Secretly Monitor Cop Stops With New ACLU App

The American Civil Liberties Union of New Jersey is unveiling an Android app allowing citizens to secretly record audio and video of police stops, and have the footage sent to the group’s servers for review.

“This app provides an essential tool for police accountability,” ACLU-NJ Executive Director Deborah Jacobs said in a statement. “Too often incidents of serious misconduct go unreported because citizens don’t feel that they will be believed. Here, the technology empowers citizens to place a check on police power directly.”

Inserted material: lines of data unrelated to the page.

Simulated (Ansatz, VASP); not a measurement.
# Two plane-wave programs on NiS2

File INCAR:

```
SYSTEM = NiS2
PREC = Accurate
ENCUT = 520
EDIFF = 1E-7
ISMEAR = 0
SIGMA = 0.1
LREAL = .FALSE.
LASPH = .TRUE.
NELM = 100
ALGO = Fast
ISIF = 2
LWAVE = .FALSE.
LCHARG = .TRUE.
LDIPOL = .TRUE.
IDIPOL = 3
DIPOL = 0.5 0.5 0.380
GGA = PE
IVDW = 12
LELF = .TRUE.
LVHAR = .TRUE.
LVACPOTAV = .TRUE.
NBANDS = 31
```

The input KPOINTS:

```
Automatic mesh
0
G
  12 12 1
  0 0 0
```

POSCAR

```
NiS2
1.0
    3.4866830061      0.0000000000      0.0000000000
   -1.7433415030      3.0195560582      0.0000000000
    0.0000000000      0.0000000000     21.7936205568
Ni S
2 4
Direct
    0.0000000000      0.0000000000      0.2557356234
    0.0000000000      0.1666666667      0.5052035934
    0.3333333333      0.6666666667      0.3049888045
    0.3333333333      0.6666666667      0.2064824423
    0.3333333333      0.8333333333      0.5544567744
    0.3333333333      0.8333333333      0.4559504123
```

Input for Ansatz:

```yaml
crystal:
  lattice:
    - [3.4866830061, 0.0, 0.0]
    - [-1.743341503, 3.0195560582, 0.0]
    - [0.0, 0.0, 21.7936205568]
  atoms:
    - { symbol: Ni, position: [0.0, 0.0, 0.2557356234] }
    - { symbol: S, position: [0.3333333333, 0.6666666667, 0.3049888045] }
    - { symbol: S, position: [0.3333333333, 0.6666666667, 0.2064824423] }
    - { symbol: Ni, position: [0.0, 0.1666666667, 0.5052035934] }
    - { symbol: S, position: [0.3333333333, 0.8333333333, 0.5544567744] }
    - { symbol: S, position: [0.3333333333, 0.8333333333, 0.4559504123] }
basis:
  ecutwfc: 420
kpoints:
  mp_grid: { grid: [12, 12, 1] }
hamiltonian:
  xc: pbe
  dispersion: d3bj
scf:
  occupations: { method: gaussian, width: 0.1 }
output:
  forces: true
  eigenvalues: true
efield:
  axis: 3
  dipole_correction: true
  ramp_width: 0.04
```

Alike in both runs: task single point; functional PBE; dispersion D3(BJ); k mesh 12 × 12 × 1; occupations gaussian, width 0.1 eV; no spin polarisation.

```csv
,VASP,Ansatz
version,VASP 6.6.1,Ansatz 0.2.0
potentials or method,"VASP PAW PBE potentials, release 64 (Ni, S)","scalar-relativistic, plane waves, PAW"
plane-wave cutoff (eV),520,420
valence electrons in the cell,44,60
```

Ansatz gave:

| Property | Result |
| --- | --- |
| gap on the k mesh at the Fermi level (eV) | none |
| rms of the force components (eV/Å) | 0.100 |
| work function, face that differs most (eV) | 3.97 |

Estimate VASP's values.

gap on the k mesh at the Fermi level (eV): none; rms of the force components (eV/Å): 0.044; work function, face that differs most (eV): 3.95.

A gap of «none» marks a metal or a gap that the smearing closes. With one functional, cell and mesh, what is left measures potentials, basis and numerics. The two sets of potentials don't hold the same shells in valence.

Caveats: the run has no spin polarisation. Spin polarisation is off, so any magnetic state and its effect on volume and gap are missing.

The Police Tape app is among a growing number of apps aimed at empowering citizens in their encounters with police activity. The New York chapter of the ACLU released a similar app last month, and others enable protesters to notify family, friends and attorneys if they’ve been arrested.

Its development comes two weeks after the death of Rodney King, whose 1991 video-taped beating at the hands of Los Angeles police seemingly ushered in new role of the citizen watchdog. Now two decades later, a wide swath of the public is armed with tiny recording devices — their mobile phones, and the ACLU is seeking to make it as easy as ever to capture the authorities with video or audio — though police officers never seem to be fans of the practice.

The latest app allows users to press a button on their Android device and it will secretly record video or audio, although the phone won’t look like it’s in recording mode. The recordings can be uploaded to the New Jersey affiliate’s servers, or simply stored on the phone in a non-obvious file system location.

The iPhone version is awaiting approval from Apple.

Alex Shalom, policy counsel for the New Jersey affiliate, said in a telephone interview that though the app is intended for residents of the Garden State, if the group believes somebody outside of New Jersey’s rights were violated, the group would send the footage to the appropriate ACLU affiliate for review.

“We think taping police is a good accountability tool,” he said. “We’re bringing it into the 21st Century.”

At least in this case, the feds don’t disagree with the ACLU. In May, the Justice Department said the public had a constitutional right to record the police in public.